Man stole car from Chicago hotel valet stand while on bail for driving a different stolen car, prosecutors say

CHICAGO — Prosecutors say a Chicago man was caught driving a car stolen from a Loop hotel valet stand while on bail for allegedly driving another stolen car that he claimed to have purchased from “a crackhead.”

Jhamar Howard, 41, appeared in bond court on Tuesday afternoon on charges of possessing a stolen motor vehicle and burglary.

The situation began Saturday when a driver handed their keys to the valet attendant at the Kimpton Gray Hotel, 122 West Monroe, according to prosecutor Victor Aberdeen. Hotel surveillance video would later show Howard taking the car’s keys from the valet desk, Aberdeen said.

Jhamar Howard (2021) | Chicago Police Department

A police helicopter spotted the stolen car in traffic the next day. Chicago police patrol units found it at a gas station with Howard in the driver’s seat wearing the same clothes he was seen wearing in the hotel video, prosecutors alleged.

Howard was on parole and on bail for another stolen car case at the time.

The previous auto theft case was filed in June after Chicago police allegedly found Howard driving a car stolen a few days earlier in Forest Park. During a bail hearing last June, prosecutors said Howard told police he bought the car “from a crackhead.”

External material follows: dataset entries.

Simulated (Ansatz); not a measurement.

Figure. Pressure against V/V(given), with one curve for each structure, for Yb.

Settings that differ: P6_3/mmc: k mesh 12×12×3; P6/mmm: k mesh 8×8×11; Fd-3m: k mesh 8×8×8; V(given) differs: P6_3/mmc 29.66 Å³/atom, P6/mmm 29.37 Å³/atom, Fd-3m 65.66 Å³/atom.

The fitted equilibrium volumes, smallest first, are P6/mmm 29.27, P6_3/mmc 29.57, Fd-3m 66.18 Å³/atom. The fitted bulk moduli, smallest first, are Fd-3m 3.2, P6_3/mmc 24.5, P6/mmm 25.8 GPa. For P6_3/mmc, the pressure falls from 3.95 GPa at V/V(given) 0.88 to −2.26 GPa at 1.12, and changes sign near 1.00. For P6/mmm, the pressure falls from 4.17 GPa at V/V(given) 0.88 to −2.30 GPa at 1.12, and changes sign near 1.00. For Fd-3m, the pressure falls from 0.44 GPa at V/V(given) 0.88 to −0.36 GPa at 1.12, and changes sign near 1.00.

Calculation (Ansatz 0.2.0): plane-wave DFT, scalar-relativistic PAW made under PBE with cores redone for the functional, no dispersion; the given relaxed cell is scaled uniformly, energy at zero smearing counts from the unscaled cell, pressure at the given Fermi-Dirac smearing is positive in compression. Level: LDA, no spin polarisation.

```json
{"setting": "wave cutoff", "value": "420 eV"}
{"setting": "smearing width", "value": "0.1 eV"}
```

At the time of that incident, he was on bail for a burglary case. He settled that case by pleading guilty to a felony charge of causing injury while resisting police and was released from prison on November 15. Two days after he got out, a Cook County judge reduced his bail in the stolen motor vehicle matter from $30,000 to a recognizance bond, according to Aberdeen.

On Tuesday, his public defender said he has four children, lives with his wife, and has worked in baggage claim at O’Hare for six years. Last June, a different public defender said he had been working for a plastics company for three years.

Judge David Kelly ordered Howard to pay a $2,500 bail deposit to go home on electronic monitoring in the new stolen vehicle case. Separately, he held Howard without bail for violating bond in the June filing.